So, here I am in Japan. It’s been a while since I’ve managed to do any updates in on here, due to being busy and trying to settle in. However, I feel like I am back on track with life and have subdued to a mundane everyday existence on the other side of the globe finally, and feel I should write something here again.
Yesterday was my first proper venture outside the city of Sendai for research purposes. I have done a great deal of research in the last weeks (which has kept me busy) on the locations of potential research sites, as well as compiling a list of organisations to contact to participate in the study. A few weeks ago I made contact with an organisation working in Minamisanriku north from Sendai, and we set up a meeting in Ishonomaki for yesterday. Along the way I decided to stop by at Matshushima which is famous for its beautiful coastline, and also suffered some damages during the trunami. I had no particular goal in mind with this trip, except for gaining some raw observations.
So I hopped on the train in Sendai central station, taking the Senseki Line north. Matsushimakaigan lies approximately 25km north from Sendai and takes 40 minutes to get there on the local train. It was a lovely day and the area around Matsushimakaigan was filled with visitors aiming for the boats that will take you onto a cruise around the island landscape in the bay. As I only had about an hour, I opted to visit a tiny coastal island of Oshima, and then walk a bit along the coast towards Takagimachi to hop back on the train towards Ishinomaki. Reminders of the tsunami were present however, but were quite subtle…
Below are also a few touristy shots from Matsushimakaigan, which represents a stark contrast with the rest of my journey….
In Takagimachi I hopped back on the train. The station was tiny and for a brief moment I had the thought that it was not even open. There were no people on the platform, and in general I saw few people on the streets. This was a little surprising at first considering the hoards of people I saw in Matsushimakaigan. But, as a tourist spot Matsushimakaigan is bound to attract people around the year.
The Senseki Line to Ishinomaki was fully restored only this year. From Rikuzen-Tomiya, the train line descends to the coast and opened my view to the beautiful bay area, as well as the newly built sea defenses. The entire coast from Rikuzen-Tomiya to Tona is bordered with a sea wall, creating a barrier between the sea and the land along the natural coast line. Similar structures were visible elsewhere as well.

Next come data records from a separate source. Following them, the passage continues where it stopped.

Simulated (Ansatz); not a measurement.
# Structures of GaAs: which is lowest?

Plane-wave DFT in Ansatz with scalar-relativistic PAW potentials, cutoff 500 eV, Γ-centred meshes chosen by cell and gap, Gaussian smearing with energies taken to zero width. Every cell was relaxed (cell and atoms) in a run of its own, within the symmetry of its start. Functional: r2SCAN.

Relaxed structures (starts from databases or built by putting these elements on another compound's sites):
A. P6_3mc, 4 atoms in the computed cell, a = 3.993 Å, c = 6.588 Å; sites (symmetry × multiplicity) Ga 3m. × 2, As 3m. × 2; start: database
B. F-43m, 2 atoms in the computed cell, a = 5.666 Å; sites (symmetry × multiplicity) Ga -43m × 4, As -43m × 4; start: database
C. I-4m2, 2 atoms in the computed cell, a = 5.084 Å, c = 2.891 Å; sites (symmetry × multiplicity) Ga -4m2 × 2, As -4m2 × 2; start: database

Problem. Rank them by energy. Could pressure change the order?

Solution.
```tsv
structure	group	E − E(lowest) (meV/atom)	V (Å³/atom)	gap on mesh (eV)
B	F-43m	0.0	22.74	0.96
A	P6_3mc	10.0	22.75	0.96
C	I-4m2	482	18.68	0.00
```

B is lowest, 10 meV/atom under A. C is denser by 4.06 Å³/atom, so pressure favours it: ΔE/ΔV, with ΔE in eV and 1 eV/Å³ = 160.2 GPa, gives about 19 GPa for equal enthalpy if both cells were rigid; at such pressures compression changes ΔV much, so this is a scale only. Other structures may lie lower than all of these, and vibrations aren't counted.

After Tona, the train advances to the district of Nobiru in Higashimatsushima. The town was severely hit by the tsunami as can be seen from these eye witness accounts right after the disaster. The plan for the district is to move the entire community inland up on the hill. The relocation of the railway station has already taken place and can be seen in Google Maps (see screengrab below), while the map itself hasn’t yet been fully updated to accommodate the relocation of the trainline as well. So now it looks like Nobiru has a station but no railway.
The area around the new station however still remains completely barren. The bulldozers, trucks and builders are working energetically, but still 4.5 years after the disaster, you cannot see many structures on the hillside or on the new community site. It is elevated land, with car parks and main roads constructed but few buildings. It was interesting to see how much energy is being put into a place that to someone who might not have any knowledge of what has happened here, looks like a construction in the middle of nowhere. The lack of people and life was somewhat unsettling to me. Of course, this could just be the time of day as well…I was traveling around noon.
The train then advanced towards Rikuzen-Ono, Azuma and Yamoto. The train descends from Nobiru towards the plain again and you can see that a great deal of activity is taking place along the coastal area, but it is impossible to make out what is happening. Along the way I observed freshly laid tarmac, newly built houses, and beautifully reconstructed stations and rice fields being cultivated again. If you did not know something disastrous had happened in this area just a few years ago, you would think it was an area experiencing an economic boom with building works and new residential areas popping up everywhere.
So I finally reached Ishinomaki, which was one of the hardest hit towns in this area. It is also the biggest town and the centre of activity on the peninsula with a population of about 150 000. Before meeting with my contact, I took a walk around the town and saw it mostly being rebuilt and in good shape. Along the way there were relics and evidence of the destruction that took place however. A few pictures of these are shown below.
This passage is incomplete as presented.